We spent the day wandering around Valley Forge, enjoying the beautiful grounds, and relearning some or our country's history.
Ask someone to think of Valley Forge and they will nearly always envision an anonymous group of soldiers struggling against winter’s fury and clothed in nothing but rags. Certainly hardship did occur at Valley Forge, but the encampment experience could be characterized as “suffering as usual,” for privation was the continental soldier’s constant companion.
Army records and eyewitness accounts speak of a skilled and capable force in charge of its own destiny. Rather than wait for deliverance, the army located supplies, built log cabins to stay in, constructed makeshift clothing and gear, and cooked subsistence meals of their own concoction. Provisions, though never abundant in the early months of the encampment, were available.
This is a picture of the inside of one of the cabins the soldiers built. You will notice a fireplace for food preparation and warmth. While primitive, each cabin had seven bunks for sleeping off the floor. Imagine seven men spending the winter in these surroundings.

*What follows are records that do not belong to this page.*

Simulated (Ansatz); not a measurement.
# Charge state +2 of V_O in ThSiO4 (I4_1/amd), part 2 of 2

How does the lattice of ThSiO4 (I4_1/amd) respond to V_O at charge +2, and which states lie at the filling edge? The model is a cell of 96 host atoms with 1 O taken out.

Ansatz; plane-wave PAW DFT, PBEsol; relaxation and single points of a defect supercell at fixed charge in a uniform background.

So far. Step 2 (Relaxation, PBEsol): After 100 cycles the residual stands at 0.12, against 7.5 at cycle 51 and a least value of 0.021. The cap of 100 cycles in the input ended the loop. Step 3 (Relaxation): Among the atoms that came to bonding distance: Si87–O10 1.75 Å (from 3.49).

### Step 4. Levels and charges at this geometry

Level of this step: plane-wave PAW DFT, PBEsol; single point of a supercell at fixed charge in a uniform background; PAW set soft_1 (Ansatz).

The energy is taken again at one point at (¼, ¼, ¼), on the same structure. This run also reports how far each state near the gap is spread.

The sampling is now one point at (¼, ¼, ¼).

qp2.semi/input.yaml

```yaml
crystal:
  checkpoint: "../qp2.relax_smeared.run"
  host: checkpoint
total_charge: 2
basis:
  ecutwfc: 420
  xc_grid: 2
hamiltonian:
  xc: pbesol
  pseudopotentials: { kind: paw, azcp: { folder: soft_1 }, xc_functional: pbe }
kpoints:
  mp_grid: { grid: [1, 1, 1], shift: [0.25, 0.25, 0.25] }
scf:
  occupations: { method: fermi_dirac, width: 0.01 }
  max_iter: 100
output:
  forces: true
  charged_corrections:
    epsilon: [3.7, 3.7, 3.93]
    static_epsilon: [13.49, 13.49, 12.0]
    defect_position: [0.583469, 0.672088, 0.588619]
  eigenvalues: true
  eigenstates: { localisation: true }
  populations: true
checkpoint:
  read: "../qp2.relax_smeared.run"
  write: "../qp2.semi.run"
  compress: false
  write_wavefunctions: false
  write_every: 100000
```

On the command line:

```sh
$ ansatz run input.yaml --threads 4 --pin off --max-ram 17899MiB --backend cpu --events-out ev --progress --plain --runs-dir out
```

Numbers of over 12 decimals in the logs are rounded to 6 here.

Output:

Shortages of clothing did cause severe hardship for a number of men, but many soldiers had a full uniform, and the well-equipped units patrolled, foraged, and defended the camp. The sound that would have reached your ears on approaching the camp was not that of a forlorn howling wind, but rather that of hammers, axes, saws, and shovels at work.
The small building known as Washington’s Headquarters was the place where General George Washington and his staff lived and worked for the six months of the Valley Forge winter encampment. Beginning on May 23, visitors will be delighted by a fully restored building and completely new facilities surrounding it.